Static arrays VS. dynamic arrays in C++11

I know that it's a very old debate that has already been discussed many times all over the world. But I'm currently having troubles deciding which method I should use rather than another between static and dynamic arrays in a particular case. Actually, I woudn't have used C++11, I would have used static arrays. But I'm now confused since there could be equivalent benefits with both.
First solution:
template<size_t N>
class Foo
{
private:
int array[N];
public:
// Some functions
}
Second solution:
template<size_t N>
class Foo
{
private:
int* array;
public:
// Some functions
}
I can't happen to chose since the two have their own advantages:
Static arrays are faster, and we don't care about memory managment at all.
Dynamic arrays do not weigth anything as long as memory is not allocated. After that, they are less handy to use than static arrays. But since C++11, we can have great benefits from move semantics, which we can not use with static arrays.
I don't think there is one good solution, but I would like to get some advice or just to know what you think of all that.

I will actually disagree with the "it depends". Never use option 2. If you want to use a translationtime constant, always use option 1 or std::array. The one advantage you listed, that dynamic arrays weigh nothing until allocated, is actually a horrible, huge disadvantage, and one that needs to be pointed out with great emphasis.
Do not ever have objects that have more than one phase of construction. Never, ever. That should be a rule committed to memory through some large tattoo. Just never do it.
When you have zombies objects that are not quite alive yet, though not quite dead either, the complexity in managing their lifetime grows exponentially. You have to check in every method whether it is fully alive, or only pretending to be alive. Exception safety requires special cases in your destructor. Instead of one simple construction and automatic destruction, you've now added requirements that must be checked at N different places (# methods + dtor). And the compiler doesn't care if you check. And other engineers won't have this requirement broadcast, so they may adjust your code in unsafe ways, using variables without checking. And now all these methods have multiple behaviors depending on the state of the object, so every user of the object needs to know what to expect. Zombies will ruin your (coding) life.
Instead, if you have two different natural lifetimes in your program, use two different objects. But that means you have two different states in your program, so you should have a state machine, with one state having just one object and another state with both, separated by an asynchronous event. If there is no asynchronous event between the two points, if they all fit in one function scope, then the separation is artifical and you should be doing single phase construction.
The only case where a translation time size should translate to a dynamic allocation is when the size is too large for the stack. This then gets to memory optimisation, and it should always be evaluated using memory and profiling tools to see what's best. Option 2 will never be best (it uses a naked pointer - so again we lose RAII and any automatic cleanup and management, adding invariants and making the code more complex and easily breakable by others). Vector (as suggested by bitmask) would be the appropriate first thought, though you may not like the heap allocation costs in time. Other options might be static space in your application's image. But again, these should only be considered once you've determined that you have a memory constraint and what to do from there should be determined by actual measurable needs.

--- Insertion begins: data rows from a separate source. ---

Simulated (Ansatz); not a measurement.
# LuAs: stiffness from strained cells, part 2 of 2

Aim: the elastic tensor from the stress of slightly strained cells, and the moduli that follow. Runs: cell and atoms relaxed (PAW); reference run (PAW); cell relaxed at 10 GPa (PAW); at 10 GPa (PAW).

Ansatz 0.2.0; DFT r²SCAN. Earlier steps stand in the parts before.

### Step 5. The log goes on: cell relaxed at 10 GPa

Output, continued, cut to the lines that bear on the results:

Use neither. You're better off using std::vector in nearly any case. In the other cases, that heavily depends on the reason why std::vector would be insufficient and hence cannot be answered generally!

I'm currently having a problem to decide which one I should use more than another in a particular case.
You'll need to consider your options case-by-case to determine the optimal solution for the given context -- that is, a generalization cannot be made. If one container were ideal for every scenario, the other would be obsolete.
As mentioned already, consider using std implementations before writing your own.
More details:
Fixed Length
Be careful of how much of the stack you consume.
May consume more memory, if you treat it as a dynamically sized container.
Fast copies.
Variable Length
Reallocation and resizing can be costly.
May consume more memory than needed.
Fast moves.
The better choice also requires you understand the complexity of creation, copy, assign, etc. of the element types.
And if you do use std implementations, remember that implementations may vary.
Finally, you can create a container for these types which abstract the implementation details and dynamically select an appropriate data member based on the size and context -- abstracting the detail behind a general interface. This is also useful at times to disable features, or to make some operations (e.g. costly copies) more obvious.
In short, you need to know a lot about the types and usage, and measure several aspects of your program to determine the optimal container type for a specific scenario.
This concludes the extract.